The Corporate Governance Committee ("CGC") was established to review the development and promotion of best practices in corporate governance, especially among public-listed companies in Singapore. (More details can be found in the Appendix.)

Scope of CGC's Review

The Committee studied the international best practices of corporate governance in major jurisdictions (e.g. the UK Combined Code, the Australian Bosch Report, the Canadian Dey Report, the US Blue Ribbon Committee and the OECD Principles of Corporate Governance) and examined the circumstances facing listed companies in Singapore.

After extensive deliberations, the Committee recommends that Singapore should have a Code of Corporate Governance that contains the best corporate governance practices, to serve as a model and benchmark for Singapore companies to strive towards. In particular, the Committee focused on four main areas, which are key tenets that underlie good corporate governance:

Board Matters;
Remuneration Matters;
Accountability and Audit; and
Communication with Shareholders.

Despite faring well in global competitiveness rankings, Singapore had lagged in several areas on corporate governance. Increasingly, investors, especially international institutional investors, are demanding high corporate governance standards in companies that they invest in. The Committee hopes that this Code will provide guidance on corporate governance principles that will spur Singapore companies to improve their boardroom practices.

Key Recommendations in the Code

Companies are encouraged, as a best practice, to adopt the recommendations set out in the Code. Legislation of the Code is not recommended. This is in line with Singapore's move from a merit-based regime to a disclosure-based regime.

The Committee proposes that listed companies be required to disclose their corporate governance practices with specific references to each of the guidelines set out in the Code. Where they deviate from these best practices, companies should disclose the variations, with appropriate explanations. This disclosure requirement would be reflected in SGX's Listing Manual. It is envisaged that the Code would be annexed to the Listing Manual.

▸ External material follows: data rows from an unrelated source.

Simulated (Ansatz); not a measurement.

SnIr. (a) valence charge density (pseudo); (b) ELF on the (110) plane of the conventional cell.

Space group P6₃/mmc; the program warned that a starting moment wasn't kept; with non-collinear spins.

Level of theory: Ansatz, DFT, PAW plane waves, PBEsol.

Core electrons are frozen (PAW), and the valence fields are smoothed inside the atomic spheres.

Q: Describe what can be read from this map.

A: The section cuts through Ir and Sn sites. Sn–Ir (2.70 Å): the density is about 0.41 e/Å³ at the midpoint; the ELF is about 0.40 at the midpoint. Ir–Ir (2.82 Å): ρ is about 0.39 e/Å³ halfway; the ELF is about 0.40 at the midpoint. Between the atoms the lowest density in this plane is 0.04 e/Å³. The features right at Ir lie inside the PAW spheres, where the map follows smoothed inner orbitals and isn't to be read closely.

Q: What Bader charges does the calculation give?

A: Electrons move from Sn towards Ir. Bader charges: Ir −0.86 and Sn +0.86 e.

The Committee will be recommending numerous corporate governance best practices. Among the major ones are:

To ensure a formal and transparent process for the appointment of new directors, companies should establish a Nominating Committee. The Nominating Committee is also expected to propose objective performance criteria that measure how the Board has enhanced long-term shareholders' value;
The Board should also establish a Remuneration Committee. This will lead to a formal and transparent procedure for fixing remuneration packages of individual directors so that the remuneration of directors and senior executives reflects their performance and contribution to the company. The Code also provides more clarity on the principles of compensating executive versus non-executive directors, such that no director is involved in deciding his own remuneration;
The Code recommends that at least a third of the board should be independent. In this regard, the Code has laid down clearer and stricter guidelines on the definition of independence. Companies should also specify clear measures for evaluating board performance, and provide improved disclosures of directors' background and qualifications.
The CGC believes that it is important for Audit Committees to be made up entirely of non-executive directors, which is a departure from the current practice where executive directors can sit on audit Committees. The Committee feels that while an Audit Committee has a right to request the presence of an executive director at its meetings, it should not have executive directors as its members; and
Companies should provide timely and fair disclosure to all shareholders.

Public Consultation Website

The Committee has come to some preliminary views on the various aspects of corporate governance. The Committee wishes to enhance and strengthen the final report through feedback and further ideas from the public.

We invite interested parties to visit the public consultation website at to provide their comments and feedback on the consultation paper. The website will be hosted on the Ministry of Finance homepage with links from the Registry of Companies and Businesses and the Monetary Authority of Singapore homepages. The public may send in their comments via email to or via fax to 337 4134.

The public consultation will be opened till 31 December 2000. The committee will consider all feedback, and finalise its recommendations by the first quarter of 2001.

Public consultation by the other two review committees

Besides the CGC, the Government has also set up the Disclosure and Accounting Standards Committee ("DASC") and the Company Legislation and Regulatory Framework Committee ("CLRFC").

The DASC will be posting its consultation paper on the Internet for public feedback in early December 2000. The CLRFC's consultation paper will be ready for discussion next year, as the CLRFC cannot complete its work until the recommendations from the other two committees are finalised.


Background and Objective of the Committee

Corporate regulation and governance has emerged as one of the critical areas of well functioning economies. Singapore needs to move quickly to align ourselves with the highest standards and practices of excellence in corporate governance. We need to ensure that our corporate regulatory framework remains conducive to enterprise, while ensuring that the interests of the investing public are looked after. This is especially so as Singapore moves towards a disclosure-based regime.

The Corporate Governance Committee (CGC) was set up to review the development and promotion of best practices in corporate governance, especially among public-listed companies in Singapore. Members of the CGC include distinguished representatives from various pertinent groups - directors, lawyers, accountants, fund managers, investment bankers, businessmen and regulators. The Committee members were drawn from sectors that can best express the needs of the market and business environment.